HYDERABAD/MUMBAI: The reporting norms for insurers to track individuals who are using unaccounted money to buy insurance policies are up for review. The move comes less than a year after the government made it mandatory for insurers to comply with the guidelines on anti-money laundering.
Money laundering is a practice of moving illegally-acquired cash through the financial system to make it legal. Authorities in India have shifted their focus to insurance since the life industry has been driven by investment products rather than protection policies in recent times. Insurers are now required to identify income sources and also report suspicious transactions to the Financial Intelligence Unit-India (FIU-IND), a nodal government agency that tracks money laundering attempts and then probes them further.
Top FIU-IND officials met up with both general and life insurers earlier this month to take stock of their compliance levels. The results revealed a mixed bag with some insurers yet to come on board. Insurers, on their part, say there are a few glitches in implementing these guidelines. State-owned insurers, for instance, want the Rs 50,000 limit for accepting cash payments raised as rural customers do not have access to banking facilities.
According to the chairman of the insurance regulator, IRDA, C S Rao, any change in the rules will need the finance ministry’s approval. From FIU-IND’s perspective, a higher limit for premium payments in cash would mean adding more cash transactions in the economy. “Our goal is to encourage all stakeholders in the financial sector to move towards a cheque economy as this would help curb money laundering,” said a senior official.
Insurers also have to report integrally-connected cash transactions exceeding Rs 10 lakh a month to FIU-IND. Officials say there have been instances where individuals buy multiple policies and pay premium in cash. In many cases, the integrally-connected cash transactions are a tad short of Rs 10 lakh a month and thus escape from being reported.
The guidelines now in vogue require insurers to report suspicious transactions, including those which could be ‘structuring deals’. These are deals which are artificially carved into several transactions to avoid reporting requirements.

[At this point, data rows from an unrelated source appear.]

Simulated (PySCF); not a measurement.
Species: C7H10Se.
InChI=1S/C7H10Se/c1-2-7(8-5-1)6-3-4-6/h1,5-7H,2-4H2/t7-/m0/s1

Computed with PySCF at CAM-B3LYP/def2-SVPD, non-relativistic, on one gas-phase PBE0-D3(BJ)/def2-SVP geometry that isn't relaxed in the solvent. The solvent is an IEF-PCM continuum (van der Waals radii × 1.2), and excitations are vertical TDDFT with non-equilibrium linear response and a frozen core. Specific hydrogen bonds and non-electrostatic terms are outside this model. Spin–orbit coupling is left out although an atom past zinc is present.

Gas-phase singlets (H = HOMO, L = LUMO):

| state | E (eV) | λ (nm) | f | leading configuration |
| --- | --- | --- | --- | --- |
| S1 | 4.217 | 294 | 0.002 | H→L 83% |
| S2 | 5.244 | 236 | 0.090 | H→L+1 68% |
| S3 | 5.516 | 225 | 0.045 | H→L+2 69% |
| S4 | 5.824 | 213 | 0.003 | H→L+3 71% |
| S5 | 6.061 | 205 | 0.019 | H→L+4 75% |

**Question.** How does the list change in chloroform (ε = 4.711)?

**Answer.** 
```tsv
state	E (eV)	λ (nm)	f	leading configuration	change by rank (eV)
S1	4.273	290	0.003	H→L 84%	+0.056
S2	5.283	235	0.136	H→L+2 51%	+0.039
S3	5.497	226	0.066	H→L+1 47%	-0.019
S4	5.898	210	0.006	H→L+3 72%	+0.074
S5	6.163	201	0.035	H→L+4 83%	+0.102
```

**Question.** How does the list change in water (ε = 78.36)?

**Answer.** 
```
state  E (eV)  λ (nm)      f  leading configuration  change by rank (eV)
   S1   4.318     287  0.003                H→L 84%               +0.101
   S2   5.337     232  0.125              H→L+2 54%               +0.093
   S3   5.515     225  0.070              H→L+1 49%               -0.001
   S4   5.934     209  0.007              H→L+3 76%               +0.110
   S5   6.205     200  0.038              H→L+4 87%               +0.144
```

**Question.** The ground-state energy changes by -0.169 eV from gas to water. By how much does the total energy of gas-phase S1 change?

Some insurers, particularly state-owned companies, say their existing IT systems are not equipped to identify if a proposer has simultaneously made applications in various offices across the country. All insurance companies are now putting in place a software to identify multiple policies by the same customer.
“It is important to know this not just from the asset liability management guidelines point of view, but also for a company’s own risk management” says Deepak Satwalekar, MD, HDFC Standard Life. An insurer should know whether the proposal he has on hand is a single proposal for Rs 10 lakh sum insured or whether it is a part of multiple proposals that add up to Rs 1 crore on the life of the same individual, he adds.
It is tough to keep an audit trail of such transactions unless insurers report these as suspicious transactions. Indeed, some of them have done that. The regulator had, in fact, told insurers to look at lower thresholds for cash transactions when it issued guidelines for anti-money laundering last year.
A section within the government reckons that there is a case for lowering the threshold for premium payments in cash. Mutual funds, for instance, do not accept cash from investors. “If mutual funds can do it, why not insurance companies,” argues an official.
According to S V Mony, secretary-general , Life Insurance Council, the insurance industry is not opposed to anti-money laundering guidelines per se. But too many administrative procedures may be a deterrent to the sector’s growth. The photograph of the policyholders, for instance, is a must under the know-your-customer norms, though an exception has been made for micro-insurance. Insurers are finding it tough to comply with this requirement as well.